The credits state that percussionist Vasco Trilla plays timpani and gong. There are certainly other sounds occurring, but if correct, the limitations prove useful. At least to these ears, many of the sounds would remain unidentifiable. Narrowing the focus also ensures enhanced listener comprehension. There is nothing demonstrating performer accomplishment more completely than to explore an instrument in depth and detail, and there can be nothing more beautiful than this album of improvised percussion on which Trilla does just that.

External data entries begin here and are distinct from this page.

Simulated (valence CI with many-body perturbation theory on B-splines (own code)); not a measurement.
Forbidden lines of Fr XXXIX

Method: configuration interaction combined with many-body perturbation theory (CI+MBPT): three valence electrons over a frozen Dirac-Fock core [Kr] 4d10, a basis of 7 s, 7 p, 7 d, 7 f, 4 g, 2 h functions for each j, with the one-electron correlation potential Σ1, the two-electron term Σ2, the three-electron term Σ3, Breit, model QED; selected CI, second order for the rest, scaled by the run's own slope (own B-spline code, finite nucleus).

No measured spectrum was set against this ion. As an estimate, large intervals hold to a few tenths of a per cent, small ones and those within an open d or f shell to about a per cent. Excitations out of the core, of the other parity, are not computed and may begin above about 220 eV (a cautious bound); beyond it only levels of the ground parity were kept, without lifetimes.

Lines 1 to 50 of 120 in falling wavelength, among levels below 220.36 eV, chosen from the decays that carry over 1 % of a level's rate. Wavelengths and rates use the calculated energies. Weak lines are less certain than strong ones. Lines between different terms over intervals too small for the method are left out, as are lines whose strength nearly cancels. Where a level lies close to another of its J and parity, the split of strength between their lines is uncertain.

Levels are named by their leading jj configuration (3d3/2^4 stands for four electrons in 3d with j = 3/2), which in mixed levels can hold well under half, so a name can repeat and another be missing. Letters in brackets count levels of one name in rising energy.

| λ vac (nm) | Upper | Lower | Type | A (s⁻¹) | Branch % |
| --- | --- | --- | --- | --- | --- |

There are certain tracks where the timbral origin is obvious, as with "Hylomorphism", where the dialogue of timpani and gong mark time while also putting it to rest. In other cases, sound demarcation becomes delightfully hazy, as in the opening and concluding tracks, where it sounds as if a siren is also in play. Trilla bows, strikes, rolls and otherwise cajoles his instruments into extraordinary emotive states bespeaking a confluence of size and color, sometimes in clear and stark gestures and at others in concentric waves of crescendo and pitch. "Celestial Spheres" is irresistible for that reason, with its bell-like sonorities sliding and gently swooping beyond the easy categorizations of pitch and register. On the opposite end of the spectrum lies the roar and corporeal shimmer of "Living Bodies," where the gong provides a supporting role to a blinding onslaught of upper-register tintinnabulation.

The most remarkable thing about the music is its meditative roots. No matter how large, steep or gentle the swells and rocks of which it might be comprised, there is a steadiness and calm to the whole, something peaceful in the structure and form. The recording is not distant, and there is plenty of detail to tickle the ear, but there is a sense of vastness, or height, or depth — difficult to say exactly which — that pervades every note and sound. There is not so much a sense of movement as a sort of stasis in motion; or is it the opposite? Try this one with headphones or on a really good playback system for the complete and completely palpable experience.